Team

BULGARIAN RESEARCH TEAM

Institute for the Study of Societies and Knowledge, Bulgarian Academy of Sciences

Rumiana Stoilova is Professor and Director of the Institute for the Study of Societies and Knowledge at BAS. Her research interests and expertise are focused on the international comparative research on transitions from education to work in Europe; integration of youth into the labour market; impact of education and gender on stratification; social trust and mechanisms for obtainment of equal access to educational opportunities; impact on welfare state on groups in risk of poverty and exclusion. Rumiana Stoilova is a principal investigator of the BSRP School-to-Work project in partnership with Christian Imdorf from the University of Basel.
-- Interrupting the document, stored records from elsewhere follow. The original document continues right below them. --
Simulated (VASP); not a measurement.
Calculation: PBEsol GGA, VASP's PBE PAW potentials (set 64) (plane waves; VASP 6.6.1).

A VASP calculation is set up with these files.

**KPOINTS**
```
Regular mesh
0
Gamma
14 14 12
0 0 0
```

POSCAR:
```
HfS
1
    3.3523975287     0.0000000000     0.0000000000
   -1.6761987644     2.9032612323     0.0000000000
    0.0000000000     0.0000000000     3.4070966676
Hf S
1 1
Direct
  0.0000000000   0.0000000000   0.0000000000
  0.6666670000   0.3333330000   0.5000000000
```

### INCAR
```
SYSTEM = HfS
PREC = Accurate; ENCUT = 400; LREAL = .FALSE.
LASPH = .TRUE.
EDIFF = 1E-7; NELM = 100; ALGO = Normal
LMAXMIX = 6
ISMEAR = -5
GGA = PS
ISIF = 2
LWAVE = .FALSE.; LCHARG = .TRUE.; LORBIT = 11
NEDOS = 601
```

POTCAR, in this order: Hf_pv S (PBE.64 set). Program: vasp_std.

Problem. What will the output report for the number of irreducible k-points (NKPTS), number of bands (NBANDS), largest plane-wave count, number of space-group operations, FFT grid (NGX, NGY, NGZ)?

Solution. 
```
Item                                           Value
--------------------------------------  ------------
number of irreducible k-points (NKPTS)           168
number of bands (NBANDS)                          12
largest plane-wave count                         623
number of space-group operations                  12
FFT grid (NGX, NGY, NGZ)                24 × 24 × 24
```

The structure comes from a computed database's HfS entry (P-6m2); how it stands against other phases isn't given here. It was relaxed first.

Pepka Boyadjieva is Professor at the Institute for the Study of Societies and Knowledge at BAS. Her research interests are in the field of education with emphasis on higher education, lifelong learning and school to work transition. Professor Boyadjieva teaches courses of Sociology of education at Sofia University “St. Kliment Ohridski” and New Bulgarian University. She is Honorary professor of Sociology of education at the University of Nottingham and member of the Editorial Board of the ISA’s SSIS series Sage Studies in International Sociology Books and of International Journal of Lifelong Education. Pepka Boyadjieva is an expert to the EU Commission and one of the Bulgarian leading researchers in the BSRP School-to-Work project.

Petya Ilieva-Trichkova is Assistant at the Institute for the Study of Societies and Knowledge, Bulgarian Academy of Sciences. Her research interests are in the area of higher education, graduate employability and social justice. In the period between 2010 and 2013 she was a Marie Curie fellow in the FP7 project EduWel Education as Welfare. Her host institution was Adam Mickiewicz University in Poznan where she is a PhD student in Philosophy. Petya Ilieva-Trichkova is a member of the research team of the BSRP School-to-Work project.

Lachezar Marius Nyagolov is Sociologist at the Institute for the Study of Societies and Knowledge, Bulgarian Academy of Sciences. His research interests are in the area of education, new types of employment and labor market entry of graduates. He is PHD student at the Institute for the Study of Societies and Knowledge and a member of the research team of the BSRP School-to-Work project.

Dr. Elitsa Dimitrova is a researcher working in the field of Population Studies and the Sociology of the Family. She has an extensive training in social science research methodology (qualitative and quantitative methods) and in formal demography from the Max Plank Institute for Demographic Research, Germany and from the University of Michigan, USA. Elitsa Dimitrova participated in several international projects related to the recent family and fertility changes in European countries and in public evaluation of family policy effectiveness.

SWISS RESEARCH TEAM

Department of Social Sciences, Social Research and Methodology Group, University of Basel

Christian Imdorf is a full professor in the sociology of education at the Leibniz University Hannover. His research projects focus on education systems and gendered school-to-work transitions, on new organisational and institutional forms of vocational training, on social inequality in higher education, and on labour market integration of disadvantaged young workers. He was a member of the TREE (Transitions from Education to Employment) panel survey management team and a coordinator of the Sociology of Education Research Network of the Swiss Sociological Association. He is the Swiss primary investigator of the BSRP School-to-Work project.

Franziska Bieri received her Ph.D. in Sociology from Emory University in Atlanta, USA. She is a faculty member at Indiana Tech's Global Leadership Doctoral Program and also teaches at the University of Maryland University College. Her areas of research include civil society & global governance and comparative labor markets. Dr. Bieri is the author of 'From Blood Diamonds to the Kimberley Process: How NGOs Cleaned Up the Global Diamond Industry'. Over the last decade, Franziska Bieri has taught Sociology courses at Emory University, Morehouse College, the University of North Georgia, and the University of Maryland University College. She is one of the Swiss researchers in the BSRP School-To-Work Project.